This means that the skeleton_experiment is running, and trying to connect to the rl_glue executable server on the local machine through port 4096!

You can kill the process by pressing CTRL-C on your keyboard.

The Skeleton experiment is very simple and well documented, so we won't spend any more time talking about it in these instructions. Please open it up and take a look.

Running All Three Components Together

At this point, we've compiled and run each of the three components, now it's time to run them with the rl_glue executable server. The following will work from the examples directory if you have them all built, and RL-Glue installed in the default location:
	>$ cd examples/skeleton
	>$ rl_glue &
	>$ python skeleton_agent.py &
	>$ python skeleton_environment.py &
	>$ python skeleton_experiment.py &

If RL-Glue is not installed in the default location, you'll have to start the rl_glue executable server using its full path (unless it's in your PATH environment variable):

	>$ /path/to/rl-glue/bin/rl_glue &

You should see output like the following if it worked:

	>$ rl_glue &
RL-Glue Version 3.0-beta-1, Build 848:856
RL-Glue is listening for connections on port=4096

>$ PYTHONPATH=~/PythonCodec/src python skeleton_agent.py &
RL-Glue Python Agent Codec Version: 2.0 (Build 250)
     Connecting to 127.0.0.1 on port 4096...
     Agent Codec Connected
     RL-Glue :: Agent connected.

>$ PYTHONPATH=~/PythonCodec/src python skeleton_environment.py &
RL-Glue Python Environment Codec Version: 2.0 (Build 250)
     Connecting to 127.0.0.1 on port 4096...
     Environment Codec Connected
     RL-Glue :: Environment connected.

>$ PYTHONPATH=~/PythonCodec/src python skeleton_experiment.py &
Experiment starting up!
RL-Glue Python Experiment Codec Version: 2.0 (Build 250)
     Connecting to 127.0.0.1 on port 4096...
     RL-Glue :: Experiment connected.

RL_init called, the environment sent task spec: VERSION RL-Glue-3.0 
PROBLEMTYPE episodic DISCOUNTFACTOR 1.0 OBSERVATIONS INTS (0 20) 
ACTIONS INTS (0 1)  REWARDS (-1.0 1.0)  
EXTRA skeleton_environment(Python) by Brian Tanner.

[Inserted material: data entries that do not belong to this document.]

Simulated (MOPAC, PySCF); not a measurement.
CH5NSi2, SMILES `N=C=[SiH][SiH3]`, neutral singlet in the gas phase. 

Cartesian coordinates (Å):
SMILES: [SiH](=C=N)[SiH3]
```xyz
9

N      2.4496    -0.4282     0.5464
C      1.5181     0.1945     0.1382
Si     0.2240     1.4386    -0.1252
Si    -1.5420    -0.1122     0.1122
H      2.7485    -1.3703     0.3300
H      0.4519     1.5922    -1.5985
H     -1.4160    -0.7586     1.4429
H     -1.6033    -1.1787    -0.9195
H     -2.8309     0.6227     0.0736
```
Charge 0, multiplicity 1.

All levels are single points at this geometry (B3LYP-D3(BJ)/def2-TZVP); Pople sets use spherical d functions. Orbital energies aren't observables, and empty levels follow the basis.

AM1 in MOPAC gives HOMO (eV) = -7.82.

----------Sending some sample messages----------
Agent responded to "what is your name?" 
with: my name is skeleton_agent, Python edition!
Agent responded to "If at first you don't succeed; call it version 1.0" 
with: I don't know how to respond to your message

Environment responded to "what is your name?" 
with: my name is skeleton_environment, Python edition!
Environment responded to "If at first you don't succeed; call it version 1.0" 
with: I don't know how to respond to your message


----------Running a few episodes----------
Episode 0	 42 steps 	1.0 total reward	 1 natural end
Episode 1	 28 steps 	1.0 total reward	 1 natural end

Episode 2	 96 steps 	-1.0 total reward	 1 natural end
Episode 3	 52 steps 	1.0 total reward	 1 natural end
Episode 4	 100 steps 	0.0 total reward	 0 natural end
Episode 5	 1 steps 	0.0 total reward	 0 natural end
Episode 6	 82 steps 	1.0 total reward	 1 natural end


----------Stepping through an episode----------
First observation and action were: 10 and: 1


----------Summary----------
It ran for 66 steps, total reward was: -1.0


Going Further - Mines Sarsa Example Project

The skeleton sample project is extremely limited and only shows the mechanics of how RL-Glue components are structured using the Python codec. The mines-sarsa sample project is much richer.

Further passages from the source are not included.